Voice/Vision Holocaust Survivor Oral History Archive

Martin Koby - April 20, 1999

Russian Liberation (continued)

And he--you know, it's--that's how you tell a story. He said, the man took the parts of the machine gun, put it in his pocket. And he said, "How are they going to fight?" That--this is Szczasny telling it. And they went on the front line. The question is, how's he going to fire it? What good is it?

This, this is all in Russian, of course.

Yeah, it's all in Russian.

And you--did you understand it--the...

Well, we--you know...

Most of it?

No, Mr., Mr....


...Mr. Szczasny was telling my father in Ukrainian, because my father was not too good at Czech.


So I understood it perfectly.

So is it--to, to this point, you hadn't really met any of the Russians yet, they were...

In person, no, no, no. This was the first day we saw the Russians. We stayed in that bunker until tomorrow morning. And in the morning before sundown, we got out and went through the back--to the--through the back of the houses, we went to our house. You know, I think you, you become--Mr. Czepko's lesson, in some way you know uh, you go to college to learn how to learn, right?

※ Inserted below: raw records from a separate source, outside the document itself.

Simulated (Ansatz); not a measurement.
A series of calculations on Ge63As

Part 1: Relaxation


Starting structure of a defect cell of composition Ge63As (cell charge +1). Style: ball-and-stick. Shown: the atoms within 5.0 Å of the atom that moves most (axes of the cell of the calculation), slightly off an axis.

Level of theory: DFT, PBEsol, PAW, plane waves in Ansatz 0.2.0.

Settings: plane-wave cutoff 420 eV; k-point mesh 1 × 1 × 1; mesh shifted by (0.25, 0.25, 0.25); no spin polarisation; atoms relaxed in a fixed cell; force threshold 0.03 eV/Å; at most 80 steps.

Or how to do--how to think or how to read and how to see.




Okay. Well, that lesson paid off, because--and I never forgot it--the minute we walked outside and my father said, "We go through the back." Uh, the back of the houses you know, back--through the back street, I knew exactly why it was done. And I'm so proud that I understood. This way he has to stay here, right. You don't know who's going to resent Mr. Szczasny's hiding Jews. This way you don't put your friends in jeopardy.

In jeopardy.

But I--it--you know, it clicked. It clicked! And I guess, I don't know, from the experience or my age or it was--you know, the that's what influences. We got to our house and it was full of Russian soldiers.

To your house?

Yeah. There was--a Ukrainian lady was living in the house, as she--as if it was her house!


But they were packed with soldiers. On the floor and on the tab...they were sleeping on the floor, on the table, under the table...


...on chairs. And I remember one nice incident when we were there. They, they asked us you know, who we are, blah, blah. So we told them. They didn't--ah, big deal. They didn't pay attention. They had one soldier sleep--sleeping on three chairs. My father and my mother's part of the furniture, the chairs. They were--they still stood there. Other people used them that lived in the house. And uh, they couldn't get him up. He wanted to sleep, he was tired. You know, a young guy, the Tommy gun you know, the...

Uh-huh, yeah.

...automatic Tommy gun on his chest like this and he's sleeping there. And I thought, "Gee, he looks young." And they tell him, you know--I don't know, he had some kind of a Armenian or some kind of a different name--it was not a Russian name--to get up and to get up. And he says, "I'll get him up, don't worry." He was in, he was in the officer's way. He was not in our way. So he finally walked up to him and he says, "Get up, we're surrounded by the Germans." And the guy jumped! Just like that. Just like there was a spring got in him, he was just ready. Stood by the window, stooped out the window you know, like this...


...to see what's going on.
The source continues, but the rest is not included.